NRI experience in improving cassava production and value addition in sub-Saharan Africa has focussed on many steps along the value chain, from farm to fork. As fresh cassava roots are highly perishable and must be consumed or processed within 72 hours after harvesting, much of the processing takes place in villages on a small scale.
To process cassava into flour, fresh cassava roots are peeled by hand, washed manually, grated using an abrasive drum, dewatered using a hand-operated press, then the mash is pulverised with a grater, then dried using different types of dryer or drying techniques. Once dried, the cassava is milled into flour. However, most of the industrial cassava processing technology that is currently available is not suitable for village-based agro-processing.
NRI’s Dr Marcelo Precoppe, a Crop Postharvest Technologist with expertise in the engineering design process, has been focusing on the dewatering stage of cassava processing – the mechanical removal of liquid from grated cassava – as this is a major bottleneck in the operation. Solving this bottleneck reduces postharvest losses of cassava, and technical improvements lower costs and increase efficiency.
Mechanical dewatering is a particularly important step in cassava processing and can lead to substantial fuel savings. The alternative is to remove water from food materials by thermal evaporation which is an energy-intensive process, due to the high latent heat of water vaporization.
However, part of the water can be removed by inexpensive nonthermal processes, like mechanical pressing or centrifugation. In Africa, mechanical dewatering of cassava is mostly done with a screw- operated or jack-operated press – an operation that entails a large amount of hard physical work by the village processors, the throughput is low, and it usually takes one hour to press 100 kg.
Undertaken as part of the CGIAR Research Program on Roots, Tubers and Bananas, Dr Precoppe has been developing an innovative press for dewatering cassava. To replace the traditional mechanical presses, the team first developed a model using chain hoists.
The grated cassava is inserted into bags and the bags are placed into a metal ‘basket’. The basket is lifted off the ground with the aid of chain hoists, and as the basket rises, the grated cassava is pushed against a stationery metal press above it, and the liquid is released through holes.

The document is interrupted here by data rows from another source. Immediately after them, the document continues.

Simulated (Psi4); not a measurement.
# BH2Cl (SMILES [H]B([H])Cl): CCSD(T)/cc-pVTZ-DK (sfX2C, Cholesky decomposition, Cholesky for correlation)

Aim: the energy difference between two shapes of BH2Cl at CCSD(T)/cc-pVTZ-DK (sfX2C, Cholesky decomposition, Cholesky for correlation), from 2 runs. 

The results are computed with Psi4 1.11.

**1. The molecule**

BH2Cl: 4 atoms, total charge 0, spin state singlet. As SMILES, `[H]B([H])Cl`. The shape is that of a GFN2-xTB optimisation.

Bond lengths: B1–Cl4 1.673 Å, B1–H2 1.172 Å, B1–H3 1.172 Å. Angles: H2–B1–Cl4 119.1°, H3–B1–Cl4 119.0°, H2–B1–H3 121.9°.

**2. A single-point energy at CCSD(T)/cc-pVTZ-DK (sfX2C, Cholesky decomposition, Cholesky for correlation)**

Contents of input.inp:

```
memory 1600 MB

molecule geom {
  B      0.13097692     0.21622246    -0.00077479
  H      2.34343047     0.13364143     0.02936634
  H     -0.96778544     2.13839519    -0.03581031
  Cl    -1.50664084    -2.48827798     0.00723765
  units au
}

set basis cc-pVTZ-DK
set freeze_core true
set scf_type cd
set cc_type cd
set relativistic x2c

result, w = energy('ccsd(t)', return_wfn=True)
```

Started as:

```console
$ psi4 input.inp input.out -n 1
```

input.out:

The press is easy to use, does not require physical strength and it can process 500 kg in one hour. The success of this first model prompted requests from the collaborators for a smaller and more affordable press. To reduce costs, the team replaced the chain hoists with easy-to-use hand winches, and the machine was properly dimensioned using a Discrete Element Method (DEM), to ensure optimum design and efficiency of the finished equipment.
The project was carried out in collaboration with partners and cassava processors in Ghana, where the prototype presses were built and are being tested. The machinery is receiving positive feedback from the equipment manufacturer and processors and has the potential to make substantial fuel savings.